There was a pause now in the operations, and General Pickett had joined us with his division of infantry. My dear old friend, Willie Pegram, who was by this time Colonel of artillery, was there with a part of his battalion. It was a great happiness to me to clasp his true hand again. The next day he was slain—dying, as he had hoped and prayed that he might, when the last hope of the Confederacy was gone. This pure, sweet, brave man, a type of the unaffected Christian soldier, remained on his horse when the Federal infantry poured in over our works, and fell to the ground mortally wounded, at the very end of the fight. To Gordon McCabe, his Adjutant, who was with him then, he spoke his last words: “I have done what I could for my country, and now I turn to my God.”

Towards evening a desperate charge was made by W. H. F. Lee’s Division, in which we lost heavily. The movement was taken up by the divisions in the centre and on the left, and we broke the enemy’s infantry and scattered them like chaff before us. I flattered myself that my usual good luck would attend me, for, as I rode abreast of the line and bowed my head in passing under a tree, the bough which I had stooped to escape was struck sharply by a rifle ball. But only two or three minutes afterward I was shot squarely in the arm, near the shoulder, and put hors de combat. Archie Randolph was by me in a minute, and poured an indefinite quantity of apple brandy down my throat. This revived me, and, with my arm in a sling, I rode back to where General Fitz Lee was, only to be ordered peremptorily, for my pains, to return instantly to head-quarters. Keith Armistead, the son of General Armistead who was killed at Gettysburg, was one of our couriers, and he went back with me. That night an ineffectual effort was made by our surgeons to find the ball, which was supposed to be near the shoulder. General Lee insisted that I should go back to Petersburg or Richmond, as I preferred. Soon after daybreak I was told that the enemy had broken our lines at Petersburg, and I could not return to that place; so I went to Richmond, where I arrived on Sunday night, April 2.

Major Warwick had begged that I would go to the house of his father, Major Abram Warwick, and I had the satisfaction of letting him know that his son was safe. Under the influence of morphine I went to sleep, notwithstanding the pain of my wound; and when I awoke in the morning Richmond had been evacuated by the Confederates, and the enemy were in possession of the city. The Warwicks had known when I arrived that our troops were about to leave Richmond, but had refrained from telling me, as they deemed it unsafe to have me moved in the condition in which I was. It was a sad, sad time. Mrs. W. B. Warwick walked up and down the long halls almost demented with grief; and there were other troubles besides those that grew out of the hazardous condition of the soldiers who had retreated with Lee. Two days before, Mr. Abram Warwick was one of the wealthiest men in Richmond, and had almost unlimited means at his command. This Monday morning the great Gallego Mills, of which he was the principal owner, lay in ashes, and he himself was without a dollar of money that would pass current in the city. So it was on every side. Hundreds of families were reduced to absolute beggary by the fire which swept over Richmond. I cannot bear to dwell upon the harrowing scenes of those days. The surgeons made another effort to extract the ball from my shoulder, and came to the wise conclusion that less harm probably would be done by letting it alone than by cutting and carving me in the effort to get it out. So they let me alone, and that ball has never troubled me since.

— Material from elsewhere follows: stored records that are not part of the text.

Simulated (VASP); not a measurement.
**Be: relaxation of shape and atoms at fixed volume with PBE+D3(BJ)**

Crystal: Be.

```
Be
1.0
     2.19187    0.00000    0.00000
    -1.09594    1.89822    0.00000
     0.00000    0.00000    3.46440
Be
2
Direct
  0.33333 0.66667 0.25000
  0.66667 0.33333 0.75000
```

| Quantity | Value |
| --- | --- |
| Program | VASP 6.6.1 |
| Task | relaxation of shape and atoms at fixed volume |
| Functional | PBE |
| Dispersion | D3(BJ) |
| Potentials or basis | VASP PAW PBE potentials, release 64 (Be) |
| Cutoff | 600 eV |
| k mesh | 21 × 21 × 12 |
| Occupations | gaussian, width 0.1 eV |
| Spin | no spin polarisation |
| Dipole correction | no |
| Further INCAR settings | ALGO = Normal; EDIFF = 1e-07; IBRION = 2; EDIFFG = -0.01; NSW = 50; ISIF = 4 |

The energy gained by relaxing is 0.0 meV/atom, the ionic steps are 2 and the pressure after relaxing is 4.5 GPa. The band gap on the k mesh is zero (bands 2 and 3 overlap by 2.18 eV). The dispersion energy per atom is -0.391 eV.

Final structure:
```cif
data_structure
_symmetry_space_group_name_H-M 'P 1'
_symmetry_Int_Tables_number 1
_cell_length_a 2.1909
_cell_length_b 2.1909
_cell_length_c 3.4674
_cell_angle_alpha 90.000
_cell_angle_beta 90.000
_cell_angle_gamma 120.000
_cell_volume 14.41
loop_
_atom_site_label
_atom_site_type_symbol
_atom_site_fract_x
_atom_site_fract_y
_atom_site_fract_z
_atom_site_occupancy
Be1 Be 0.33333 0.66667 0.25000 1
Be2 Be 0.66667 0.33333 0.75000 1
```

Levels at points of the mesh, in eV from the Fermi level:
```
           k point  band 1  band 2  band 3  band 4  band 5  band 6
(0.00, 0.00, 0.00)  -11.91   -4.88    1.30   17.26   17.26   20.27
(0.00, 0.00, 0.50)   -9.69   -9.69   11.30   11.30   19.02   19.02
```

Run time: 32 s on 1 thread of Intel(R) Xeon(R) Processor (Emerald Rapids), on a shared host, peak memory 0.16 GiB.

A week after I reached Richmond I felt strong enough to join the army again, although, of course, I could not use my arm; and Miss Agnes Lee, one of General R. E. Lee’s daughters, had arranged that I should be smuggled out of the city, under a bale of hay, in one of the market carts that came into the city with vegetables every morning. Then came the harrowing tidings that General Lee had surrendered. It seemed to us impossible that the Army of Northern Virginia should be no more, and we scouted the first reports that reached us. All too soon, however, General Lee came back to Richmond, and there was no longer room for doubt. The first returning officer whom I knew well was Colonel Manning, who, with the big tears rolling down his checks, as he sat gaunt and weary on his horse in Franklin Street, told me the pitiful story of the last days of the army and the circumstances of the surrender. The only consolation to me was that General Fitz Lee and my dear comrades had escaped unhurt, except Minnigerode, who was wounded and in the hands of the enemy, as mentioned previously.

There was nothing in the behaviour of the Federal troops to mitigate the unpleasantness of our situation. They did not rob, and they did not kill; but they sought opportunities to humiliate and annoy the defeated Confederates. One of their first orders was that no person should wear clothing with military buttons; and those who had no other buttons but military buttons must cover them so as to conceal their character. After this, the buttons on most of our uniforms, which were the only clothing we had, were covered with crape.

I had lost my desk containing my commissions and papers, which I had left in our head-quarters wagon; but Armistead had put my trunk in the ambulance, and I saved that. Armistead went back to the command as soon as he had placed me in Mr. Warwick’s care; and, as he was but poorly armed, I gave him my revolver, which thus was saved from falling into the hands of the enemy. My sabre, which was taken from me on the night that I was wounded, was unfortunately left at head-quarters, and was lost.

The war being virtually at an end, and there being no other way to get out of Richmond, I presented myself to the Provost Marshal and was duly paroled. Then I went over to Petersburg, my whole worldly possessions being a postage stamp and what was left of a five dollar greenback that a friend in Baltimore had sent me. The first thing I did with this greenback, by the way, was to get small change for it so as to make it look big; and the first luxuries that I bought were cigars and oranges.